Comoros, The People of Comoros
The 2002 population for the three islands was estimated to be 614,382. Nzwani and Njazidja each have populations of about 200,000, but the smaller size of Nzwani gives it one of the highest population densities in the world, with more than 500 persons per sq km (1,300 per sq mi). Some 67 percent of the population lives in rural areas. The largest towns are Mutsamudu (population, 1988 estimate, 14,000) and Domoni on Nzwani; Moroni (36,000) and Mitsamiouli on Njazidja; and Fomboni (7,000) on Mwali.
The population has been formed by successive settlements over at least 1,000 years. Early migrations from Madagascar were followed by Islamic settlers whose ruling elites were related to families in Kilwa and Zanzibar, islands off the coast of what is now Tanzania, as well as to families in Arabia and the Persian Gulf region. Early in the 19th century there were fresh incursions from Madagascar, and Mayotte and Mwali were ruled by Malagasy dynasties. Slaves meanwhile were regularly imported from Mozambique, and by the end of the 19th century their descendants may have constituted the majority of the population. Today there are no strong ethnic divisions; rivalries between the islands are more important than ethnic differences. The descendants of the former ruling elites may, however, tend to be more conservative Muslims who maintain ties to the broader Islamic world.
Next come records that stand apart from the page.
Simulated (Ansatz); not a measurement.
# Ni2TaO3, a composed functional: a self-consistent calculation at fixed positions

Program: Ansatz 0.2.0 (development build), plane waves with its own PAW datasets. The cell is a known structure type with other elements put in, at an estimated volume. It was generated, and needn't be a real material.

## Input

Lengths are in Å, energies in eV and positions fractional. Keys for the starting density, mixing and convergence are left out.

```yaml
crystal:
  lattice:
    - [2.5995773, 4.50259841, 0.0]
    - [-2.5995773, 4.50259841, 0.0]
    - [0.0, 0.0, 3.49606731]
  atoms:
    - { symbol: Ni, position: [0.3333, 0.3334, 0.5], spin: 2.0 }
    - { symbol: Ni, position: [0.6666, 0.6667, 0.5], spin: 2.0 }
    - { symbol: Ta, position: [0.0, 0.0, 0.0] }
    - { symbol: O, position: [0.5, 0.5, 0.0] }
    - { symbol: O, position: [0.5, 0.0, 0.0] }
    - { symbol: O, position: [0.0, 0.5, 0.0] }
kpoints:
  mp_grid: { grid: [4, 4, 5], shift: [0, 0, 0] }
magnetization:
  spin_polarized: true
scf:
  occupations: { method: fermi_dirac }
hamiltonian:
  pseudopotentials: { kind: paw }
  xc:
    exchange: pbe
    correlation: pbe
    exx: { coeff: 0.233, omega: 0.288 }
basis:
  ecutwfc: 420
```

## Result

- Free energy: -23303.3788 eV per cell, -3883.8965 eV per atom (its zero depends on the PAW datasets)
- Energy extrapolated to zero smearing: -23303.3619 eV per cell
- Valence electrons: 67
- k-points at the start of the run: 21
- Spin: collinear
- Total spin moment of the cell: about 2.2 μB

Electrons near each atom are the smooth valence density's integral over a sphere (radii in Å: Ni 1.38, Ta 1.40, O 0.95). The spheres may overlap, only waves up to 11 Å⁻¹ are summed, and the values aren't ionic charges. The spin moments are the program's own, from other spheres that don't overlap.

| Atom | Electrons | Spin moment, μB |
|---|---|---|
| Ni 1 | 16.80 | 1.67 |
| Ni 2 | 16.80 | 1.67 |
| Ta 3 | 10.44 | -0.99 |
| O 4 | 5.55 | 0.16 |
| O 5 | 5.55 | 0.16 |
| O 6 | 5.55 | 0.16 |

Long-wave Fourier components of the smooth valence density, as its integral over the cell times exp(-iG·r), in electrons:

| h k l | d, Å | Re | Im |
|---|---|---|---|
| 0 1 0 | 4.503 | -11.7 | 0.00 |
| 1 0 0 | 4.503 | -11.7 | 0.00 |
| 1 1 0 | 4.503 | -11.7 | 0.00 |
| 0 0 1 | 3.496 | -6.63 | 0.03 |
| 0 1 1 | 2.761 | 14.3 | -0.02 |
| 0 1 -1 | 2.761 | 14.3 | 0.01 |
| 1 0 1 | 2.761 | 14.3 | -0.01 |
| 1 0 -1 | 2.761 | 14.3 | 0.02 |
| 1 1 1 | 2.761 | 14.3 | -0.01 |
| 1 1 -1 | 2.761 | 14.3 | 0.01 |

Most Comorians are Sunni Muslims, with the exceptions of the resident Indians and French Creoles. French and Arabic are the official languages, but the dialects of the islands, collectively called Shimasiwa (or Comoran), are used in everyday speech. Shimasiwa is related to Swahili. Islamic schools are attended by many children, and state education is officially compulsory from the age of 7 to 16. Although 76 percent of the primary school-age children attend school, only 25 percent receive a secondary education. The state spends one-quarter of its income on education. With the exception of a lycee (French high school) in Moroni, most education is of a low standard, and educational facilities are very poor. Adult literacy was estimated to be 68 percent in 2001.
Most of the people live in houses made of palm fronds in rural villages, but wealthier people build more substantial houses of stone or concrete blocks when they marry. Most women still wear the chirumani, a colorful traditional garment made of cotton. The festivals of Islam are observed, but the principal communal celebrations are those associated with marriage. When celebrated by a wealthy family, the grand mariage can last for weeks with public and private ceremonies, as well as a concert, called the twarab, which is an occasion for traditional musicians to display their arts and for the whole community to join in the festivities. Polygyny, a form of polygamy in which a man has more than one wife, is still common among the wealthy. Each wife has her own house and is endowed with considerable amounts of gold jewelry.